Saturday, January 7, 2012

Weekend miscellany

A bit of a windy start to the New Year here in Cambridge.  The weather is warm and wet, but very strong winds rattling the windows and whistling over the roof.  No damage, but an artistic layout of the trash cans in front of the apartment.  I righted them, but they were back in the same arrangement an hour later.  There’s no winning against Nature.

I have a lot of catching up to do in the coming week (I’ve been joking that I’m not even able to keep ahead of organizing my to-do list, much less shrinking it…
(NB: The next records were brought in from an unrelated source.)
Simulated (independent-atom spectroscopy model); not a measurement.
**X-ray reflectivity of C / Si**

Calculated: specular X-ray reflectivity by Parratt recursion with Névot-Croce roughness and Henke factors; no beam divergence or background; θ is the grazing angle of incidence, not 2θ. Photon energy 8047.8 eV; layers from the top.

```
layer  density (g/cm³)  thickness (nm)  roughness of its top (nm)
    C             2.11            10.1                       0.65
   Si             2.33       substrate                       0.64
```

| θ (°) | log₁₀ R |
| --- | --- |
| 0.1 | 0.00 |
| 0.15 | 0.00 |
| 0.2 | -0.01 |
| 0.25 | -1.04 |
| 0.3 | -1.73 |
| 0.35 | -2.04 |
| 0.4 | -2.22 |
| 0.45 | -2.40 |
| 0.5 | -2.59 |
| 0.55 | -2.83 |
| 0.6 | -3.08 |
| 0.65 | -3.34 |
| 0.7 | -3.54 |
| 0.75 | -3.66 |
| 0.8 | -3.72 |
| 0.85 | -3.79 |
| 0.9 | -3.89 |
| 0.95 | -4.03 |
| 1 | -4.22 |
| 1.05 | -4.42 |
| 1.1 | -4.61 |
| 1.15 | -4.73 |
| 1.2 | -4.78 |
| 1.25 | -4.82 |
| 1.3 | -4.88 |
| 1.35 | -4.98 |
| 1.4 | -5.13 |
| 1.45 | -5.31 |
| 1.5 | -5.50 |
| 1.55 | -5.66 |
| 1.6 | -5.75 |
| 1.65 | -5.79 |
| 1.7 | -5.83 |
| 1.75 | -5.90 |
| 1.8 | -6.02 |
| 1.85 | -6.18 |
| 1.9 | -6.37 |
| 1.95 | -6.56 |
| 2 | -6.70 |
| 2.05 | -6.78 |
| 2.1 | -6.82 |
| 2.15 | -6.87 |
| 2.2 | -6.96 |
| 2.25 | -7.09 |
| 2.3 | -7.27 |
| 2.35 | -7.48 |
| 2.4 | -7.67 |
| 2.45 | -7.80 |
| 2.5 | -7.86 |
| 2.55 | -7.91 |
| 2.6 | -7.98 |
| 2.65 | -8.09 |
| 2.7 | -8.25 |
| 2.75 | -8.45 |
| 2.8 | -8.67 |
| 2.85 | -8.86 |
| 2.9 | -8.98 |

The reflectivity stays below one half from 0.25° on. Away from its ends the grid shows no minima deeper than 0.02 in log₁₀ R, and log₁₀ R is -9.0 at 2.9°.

  • Clean your appsmypermissions.org is a free website / utility suggested to me by a US-based friend.  It scans your add-ins for Facebook, twitter, Google, etc and brings the permission settings out into the open.  Most settings can be modified through the app, and I’s a great tool for getting some transparency and control over your social networking sites.
  • Wire your money:  I’m paying my business invoices and hit an especially large one from a vendor in the Netherlands that needs to be paid with cash in the US.  I asked the bank to fill in all the wire details and track / verify the transaction, always a good practice since money that goes astray because instructions are mis-typed is not easy to recover.  I checked the exchange rate: the WSJ rate is $1.277 /euro: the bank quotes $1.322/ euro plus a $30 fee.  On a 10K transfer, that is a $450 excess charge.  It doesn’t depend on how fast the money is sent, only on the amount: more than 25K$ must go to get a better differential.
    • Western Union, World First,  and American Express offer somewhat better rates: their service are free, but involve filling in a lot of paperwork and getting interviewed.  I suppose that’s a sign of our political and economic times.
    • Frustratingly, after three days of emailed questions, AMEX rejected my application out of hand, despite a longstanding business card relationship.  Their condescending note refused to give a reason, but their interview questions centered on what a BV is and why my US  company address matched my home address.
    • Anyone have better ideas?
  • Understand your British (or Americans):  It took me a long time to sort out that when you ask Brits whether they want something, “I don’t mind” means yes.  In the US, it’s sort of a grudging acceptance at best (“if you must”, unless you say the whole “Don’t mind if I do”, which means “Yes!”).  Reciprocally, it’s become obvious that their ear is not tuned to the difference between “That’s fine”, which means  ‘yes, I would, please’, and “I’m fine”, which is ‘no more, thank you’. 
    • Only the Dutch is more confusing, in which ‘yes’ sometimes means ‘yes, I don’t want any more’.  I’ve taken to just leaving the plate of cookies in the middle of the table.  I know, very un-Dutch.
  • Catch up on your reading:  Growing up, I read a lot of science fiction.  Over the years, I fell away from it as the genre was overtaken, first by New Wave literature that was nonlinear and unreadable, then by fantasy, and finally by serializations of TV shows and movies.  Classically “Hard SF” is difficult to find,   I subscribe to author David Brin’s twitter stream (and I’m a big fan of Startide Rising and his writings on information privacy), and he recommended Best SF Books, a very nice compilation of SF authors, titles and reviews.  This will leaven my sparse diet of Dutch language, China analysis, and “how to fix the financial system” readings of recent months.

For some reason we’ve been getting some really spectacular sunrises and sunsets lately. With all of the wind and rain, the atmosphere should be pretty well scrubbed, so I’m not sure what’s causing it.  But I am enjoying it.

Disclaimer:  All opinions are my own; I have not been solicited nor compensated for these comments.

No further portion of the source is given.